1. Leave to amend the prayer clause.
2. This petition is filed under Article 226 of the Constitution of India in which the petitioner has prayed that the respondent No.2 be directed to correct (1) the date of birth of the petitioner as 01.06.1969 in place of 13.06.1969, (2) name of the petitioner from 'Madulaben' to 'Vimlaben', (3) enter the name of mother of the petitioner as 'Jadiben' and (4) correct the name of the father of the petitioner from 'Patel Govindbhai Hirabhai' to 'Patel Govindbhai Hirdas' in her birth certificate. It is further prayed that the communication dated 09.01.2019 issued by respondent No.2 be quashed and set aside.
2. Heard learned advocate for the petitioner and learned Assistant Government Pleader Ms. Patel Page 1 of 5 C/SCA/2164/2019 ORDER for the respondents.
3. It is submitted by learned advocate for the petitioner that petitioner was born on 01.06.1969, however, in the birth certificate issued by the respondent authority, by mistake, it is recorded as 13.06.1969. It is submitted that in Passport, AADHAR Card, School Leaving Certificate, etc., correct date of birth of the petitioner is recorded. When the petitioner came to know about the mistake committed by the respondent No.2 while issuing the birth certificate in favour of the petitioner, she submitted an application to respondent No.2 for correction of date of birth vide application dated 28.12.2018. Petitioner has also produced documentary evidence in support of her contention. It is submitted that by the impugned communication dated 09.01.2019, the request of the petitioner is rejected by respondent No.2 by observing that respondent No.2 is not empowered to make any correction in the birth certificate. Petitioner has, therefore, preferred this petition.
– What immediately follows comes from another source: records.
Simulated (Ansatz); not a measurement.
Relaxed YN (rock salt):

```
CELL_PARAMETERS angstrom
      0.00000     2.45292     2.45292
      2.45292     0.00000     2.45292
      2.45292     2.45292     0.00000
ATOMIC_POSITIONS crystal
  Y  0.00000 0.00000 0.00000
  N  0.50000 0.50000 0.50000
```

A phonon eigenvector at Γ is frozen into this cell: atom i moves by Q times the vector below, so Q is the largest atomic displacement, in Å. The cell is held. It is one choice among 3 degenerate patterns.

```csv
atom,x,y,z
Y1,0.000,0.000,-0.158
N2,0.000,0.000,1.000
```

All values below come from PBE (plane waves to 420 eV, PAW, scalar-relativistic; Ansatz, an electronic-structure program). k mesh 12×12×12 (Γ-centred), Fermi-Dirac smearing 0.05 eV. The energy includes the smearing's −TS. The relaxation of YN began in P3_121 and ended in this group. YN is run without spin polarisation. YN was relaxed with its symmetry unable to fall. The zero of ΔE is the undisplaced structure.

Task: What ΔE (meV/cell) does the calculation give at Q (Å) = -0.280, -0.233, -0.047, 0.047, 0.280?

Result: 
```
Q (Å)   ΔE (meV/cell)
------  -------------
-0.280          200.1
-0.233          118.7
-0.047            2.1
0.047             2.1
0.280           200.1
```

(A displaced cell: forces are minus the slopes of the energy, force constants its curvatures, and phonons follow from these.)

4. Learned advocate Mr. Dastoor appearing for the petitioner has placed reliance upon the decision rendered by this Court in the case of Nitaben Nareshbhai Patel v. State of Gujarat and Ors., reported in 2008(1) GLH 556 as well as in the case of Gitaben Keshavlal Patel W/o Amrutbhai Page 2 of 5 C/SCA/2164/2019 ORDER K. Patel v. State of Gujarat & Ors., reported in 2009 (3) GLH (U.J.) 1. Relying upon the aforesaid decisions, it is submitted that respondent No.2 is empowered to make necessary correction in the birth certificate and is the competent authority under the provisions of the Registration of Births and Deaths Act, 1969 (hereinafter referred to as 'the Act of 1969'). It is further contended that without considering the documentary evidence produced by the petitioner and without referring to the provisions contained in Section 15 of the Act of 1969 and Rule 11 of the Gujarat Registration of Births and Deaths Rules, 2004 (hereinafter referred to as 'the Rules of 2004'), respondent No.2 has rejected the request of the petitioner and therefore the impugned communication be set aside and matter be remanded back to the respondent No.2 for taking the decision afresh.
5. On the other hand, learned Assistant Government Pleader is not in a position to dispute the fact that Talati-cum-Mantri is empowered to make necessary correction in the the birth certificate under the provisions of the Act of 1969.
6. I have considered the submissions canvassed by learned advocates appearing for the parties. I have also gone through the material produced on record. At the outset, it is required to be noted Page 3 of 5 C/SCA/2164/2019 ORDER that in the case of Gitaben Keshavlal Patel W/o Amrutbhai K. Patel (supra), this Court has specifically observed that Talati-cum-Mantri is empowered to make necessary correction in the birth certificate/register and is competent authority under the provisions of the Act of 1969. This Court has placed reliance upon the decision rendered by this Court in the case of Nitaben Nareshbhai Patel (supra).
7. Thus, when respondent No.2 is empowered to make necessary correction in the birth certificate/register, the impugned communication dated 09.01.2019 is required to be quashed and set aside and accordingly it is set aside. Matter is remitted back to respondent No.2 for deciding the application of the petitioner afresh. While deciding the said application, respondent No.2 shall consider the documentary evidence produced by the petitioner and after making necessary inquiry as contemplated under Section 15 of the Act of 1969 and Rule 11 of the Rules of 2004. The respondent No.2 shall carry out the aforesaid exercise and pass appropriate order in accordance with law within a period of six weeks from the date of receipt of this order. It is clarified that this Court has not examined the merits of the case of the petitioner.